Background

Introduction

In high-throughput studies one often uses databases such as the Core-COF [TLYZ17] or Core-MOF [NCC+17] database. Over the course of our work, we noticed that these databases contain a non-negligible number of duplicates, hence we wrote this tool to easily (and more or less efficiently) find and eliminate then.

Starting doing machine learning with these databases, we also noticed that we need tools for comparing them: We wanted to quantify ‘diversity’ and ‘distance’ of and between databases. Especially the DistExampleComparison class was written due to the fact that ML models are often good at interpolation but bad at extrapolation [MAC+18] – hence we needed tools to detect this.

For expensive simulations – or more efficient ML training – one also wants to have tools for clever sampling. This is what the sampling module tries to do.

Duplicate removal

The approach in the main duplicate removal routines is the following:

  1. get the the Niggli reduced cell to have the smallest possible, well defined structure

  2. get some cheap scalar features that describe the composition and use them to filter out structures that probably have the same composition.

  3. after we identified the structures with identical composition (which are usually not too many) we can run a more expensive structural comparisons using structure graphs or the Kabsch algorithm As the Kabsch algorithm is relatively inexpensive (but it needs a threshold) we also have an option, where one can use the Kabsch algorithm and then do a comparison based on the structure graphs.

Kabsch algorithm

The Kabsch algorithm [Kab76][Kab78] attempts to solve the problem of calculating the RMSD between to structures, which is in general not well defined as it depends on the relative orientations of the structures w.r.t each other. The algorithm calculates the optimal rotation matrix that mininmizes the RMSD between the structures and it is often used in visualizations to e.g. align structures. The basic idea behind the algorithm is the following:

  1. First we center the structures at the origin

  2. Then, we calculate the covariance matrix

    \[\mathbf{H}_ij = \sum_{k}^N \mathbf{P}_{ki} \mathbf{Q}_{kj}\]

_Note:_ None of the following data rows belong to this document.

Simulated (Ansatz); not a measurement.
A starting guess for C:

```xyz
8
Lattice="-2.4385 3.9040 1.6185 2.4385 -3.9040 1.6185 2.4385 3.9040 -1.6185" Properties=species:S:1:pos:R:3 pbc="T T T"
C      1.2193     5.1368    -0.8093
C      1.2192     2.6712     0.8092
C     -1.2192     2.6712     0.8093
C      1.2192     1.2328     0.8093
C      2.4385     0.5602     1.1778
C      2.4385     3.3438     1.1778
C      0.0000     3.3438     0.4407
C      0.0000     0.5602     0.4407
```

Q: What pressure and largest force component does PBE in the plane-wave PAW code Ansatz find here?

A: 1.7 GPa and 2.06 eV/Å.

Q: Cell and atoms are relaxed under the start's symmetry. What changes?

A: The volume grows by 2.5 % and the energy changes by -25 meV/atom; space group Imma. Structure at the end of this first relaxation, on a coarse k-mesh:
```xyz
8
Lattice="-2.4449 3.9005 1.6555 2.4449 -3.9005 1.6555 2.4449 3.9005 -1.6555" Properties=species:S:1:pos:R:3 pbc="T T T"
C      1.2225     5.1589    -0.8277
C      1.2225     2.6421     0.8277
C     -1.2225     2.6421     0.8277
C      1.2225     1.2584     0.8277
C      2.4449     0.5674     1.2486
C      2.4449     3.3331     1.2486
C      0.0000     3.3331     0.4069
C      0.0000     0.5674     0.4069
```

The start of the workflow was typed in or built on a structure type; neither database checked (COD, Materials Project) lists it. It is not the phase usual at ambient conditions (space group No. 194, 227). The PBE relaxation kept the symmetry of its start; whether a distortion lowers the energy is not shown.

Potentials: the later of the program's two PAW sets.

    where \(P_{ki}\) and \(Q_{kj}\) are the point-clouds (position coordinates) of the two structures.

  3. The optimal rotation matrix is then given by

    \[\mathbf{R} = \left(\mathbf{H}^\mathsf{T}\mathbf{H} \right)^{\frac{1}{2}} \mathbf{H}^{-1}\]

    which can be implemented using a SVD decomposition.

The implementation in this package is based on the rmsd package from Jimmy Charnley Kromann [Kro19], we just added routines for periodic cases.

Graph based

Hashing

Statistics

The statistics module (comparators.py) implements three different classes that allow to

  • measure the structural diversity of one database (DistStatistic)

  • compare two databases (DistComparison)

  • compare one sample with a database (DistExample)

The DistStatistic class implements parallelized versions of random (with resampling) RMSD and structure graph comparisons within a database whereas the DistComparison class also implements those but also several statistical tests like:

  • maximum mean discrepancy

  • Anderson-Darling

  • Kolmogorov-Smirnov

  • Mutual information

that work on a list of list or dataframe of features.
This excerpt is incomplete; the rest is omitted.